The mining facility with a resonant name ‘Aurelia’ was carved into the steep western slope of the Kaczawa Valley in Złotoryja, below the church and cemetery on St. Nicholas Mountain. Despite the well-known saying that ‘the deceased from Złotoryja lie in gold,’ the adit was carved by hand in search of not gold but copper ore. The mystery of the adit beneath Mount St. Nicholas is evidenced by unconfirmed information that it may be connected to the underground passages of St. Nicholas’ Church.
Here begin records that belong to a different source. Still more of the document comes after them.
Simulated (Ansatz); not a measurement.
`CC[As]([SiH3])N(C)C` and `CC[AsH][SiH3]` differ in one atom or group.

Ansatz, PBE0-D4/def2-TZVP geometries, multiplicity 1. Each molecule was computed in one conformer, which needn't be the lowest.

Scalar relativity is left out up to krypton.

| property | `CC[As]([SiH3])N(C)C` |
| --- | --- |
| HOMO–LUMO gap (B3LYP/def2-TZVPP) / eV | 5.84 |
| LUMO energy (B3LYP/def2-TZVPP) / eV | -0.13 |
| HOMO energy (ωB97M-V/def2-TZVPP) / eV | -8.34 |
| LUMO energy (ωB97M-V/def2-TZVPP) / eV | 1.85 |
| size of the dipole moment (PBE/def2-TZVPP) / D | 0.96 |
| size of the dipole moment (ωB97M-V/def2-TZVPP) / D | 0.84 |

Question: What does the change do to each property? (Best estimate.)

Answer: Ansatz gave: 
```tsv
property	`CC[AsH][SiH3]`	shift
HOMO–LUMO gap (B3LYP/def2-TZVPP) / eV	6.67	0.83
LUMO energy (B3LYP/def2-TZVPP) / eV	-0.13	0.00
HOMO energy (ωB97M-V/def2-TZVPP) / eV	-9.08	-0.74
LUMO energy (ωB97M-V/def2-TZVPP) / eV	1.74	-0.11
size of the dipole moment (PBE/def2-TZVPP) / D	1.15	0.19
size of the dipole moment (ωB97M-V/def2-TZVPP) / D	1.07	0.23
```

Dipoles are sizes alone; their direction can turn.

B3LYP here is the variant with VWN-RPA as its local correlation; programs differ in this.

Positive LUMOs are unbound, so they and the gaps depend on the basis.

The workings of the adit beneath Mount St. Nicholas were carved in massive, weakly transformed rocks of subvolcanic origin – the so-called diabases, which occur here in the form of lenses and flat magmatic bodies within the surrounding transformed sedimentary (metasedimentary) rocks – sericitic schists and phyllites of the Kaczawa metamorphic complex. Diabases formed at the bottom of the marine basin that existed in the area of today’s Kaczawskie Mountains and Foothills during geological periods known as the Ordovician and Silurian (485-419 million years ago). The mineral composition of these rocks is dominated by minerals such as albite, epidote, chlorite, calcite, actinolite, and iron oxides. In diabases, calcite and quartz veins are often encountered, which were the subject of interest for miners. These veins formed as a result of the cooling of hot solutions circulating in rock fissures. The solutions contained dissolved metal ions, such as copper and silver, which were encountered during mining operations. Gold, on the other hand, has been found in the sands and gravels overlying the diabases occurring on the southern slopes of the hill. It comes from the same veins that were exploited in the ‘Aurelia’ adit, however, it is so-called secondary gold. It was deposited in river gravels and sands through the erosion and weathering of the rocks where it originally occurred. Therefore, today we can find gold in streams and rivers flowing through the Kaczawskie Mountains and Foothills. In the 17th century, 10.6 grams of pure gold were washed out from 54 tons of sand from Mount St. Nicholas.
The digging of the first adit on the slopes of Mount St. Nicholas (next to the Aurelia adit, there are also two other smaller structures) began in 1661, resulting in the extraction of small amounts of silver and copper. During these works, older adits, probably dating back to the 14th-15th centuries, were discovered. Vertical shafts were dug from the horizontally running adit, reaching the surface. The Aurelia adit in Złotoryja, as one of the few such objects in the Kaczawskie Foothills, has been open to visitors since 1973.